Channel Estimation for Intelligent Reflecting Surface Assisted Massive MIMO Systems-A Deep Learning Approach

• Published in: IEEE communications letters Vol. 26; no. 4; pp. 798 - 802
• Main Authors: Mao, Zhendong, Liu, Xiqing, Peng, Mugen
• Format: Journal Article
• Language: English
• Published: New York IEEE 01.04.2022; The Institute of Electrical and Electronics Engineers, Inc. (IEEE)

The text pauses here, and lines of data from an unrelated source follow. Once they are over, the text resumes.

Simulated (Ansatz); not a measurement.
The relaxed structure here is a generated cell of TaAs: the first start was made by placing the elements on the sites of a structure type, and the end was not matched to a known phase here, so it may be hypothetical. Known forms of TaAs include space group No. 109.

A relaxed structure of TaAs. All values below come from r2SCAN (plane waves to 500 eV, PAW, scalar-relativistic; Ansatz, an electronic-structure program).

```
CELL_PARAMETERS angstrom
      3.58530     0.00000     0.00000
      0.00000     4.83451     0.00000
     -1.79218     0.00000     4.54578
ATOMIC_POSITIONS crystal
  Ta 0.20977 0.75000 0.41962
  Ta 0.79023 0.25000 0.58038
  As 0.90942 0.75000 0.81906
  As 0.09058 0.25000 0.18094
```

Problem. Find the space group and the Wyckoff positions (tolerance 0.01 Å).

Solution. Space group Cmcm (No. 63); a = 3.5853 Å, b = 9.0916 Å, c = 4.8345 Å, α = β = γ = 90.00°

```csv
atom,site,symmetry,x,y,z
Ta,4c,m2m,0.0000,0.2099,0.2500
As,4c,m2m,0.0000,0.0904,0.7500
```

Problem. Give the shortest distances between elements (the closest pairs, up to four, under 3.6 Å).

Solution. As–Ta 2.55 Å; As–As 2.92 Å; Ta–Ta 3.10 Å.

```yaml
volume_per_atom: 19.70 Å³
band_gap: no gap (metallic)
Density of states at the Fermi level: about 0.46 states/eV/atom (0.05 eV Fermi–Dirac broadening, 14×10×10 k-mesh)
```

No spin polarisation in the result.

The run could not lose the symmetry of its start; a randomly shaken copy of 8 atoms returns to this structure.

• Subjects: Angle of arrival; Antennas; Channel estimation; compressive sensing; Deep learning; Estimation; Intelligent reflecting surface; Manganese; Massive MIMO; Matched pursuit; Matching pursuit algorithms; Performance enhancement; Reconfigurable intelligent surfaces; Uplink
• ISSN: 1089-7798; 1558-2558
• DOI: 10.1109/LCOMM.2022.3147200

The benefits of intelligent reflecting surfaces (IRS) assisted massive multiple-input multiple-output systems are based on the accurate acquisition of channel state information but at the cost of the high pilot overhead. In this work, the sparse structure in angular domain is revealed, and then the uplink cascaded channel estimation is converted into a compressive sensing (CS) problem. However, the angle of arrival and angle of departure are fundamentally continuous values, and thus they usually do not fall precisely on the discrete grids, resulting in grid mismatch. In this case, the typical CS solution usually yields the compromised reconstruction performance. To address this issue, we proposed a deep learning-based approach with the traditional orthogonal matching pursuit followed by the residual network to improve the performance. Furthermore, a straightforward network structure is proposed to reduce computational complexity. Simulation results demonstrate that the proposed solutions achieve a better estimation performance and require lower pilot overhead compared with the state-of-the-art ones.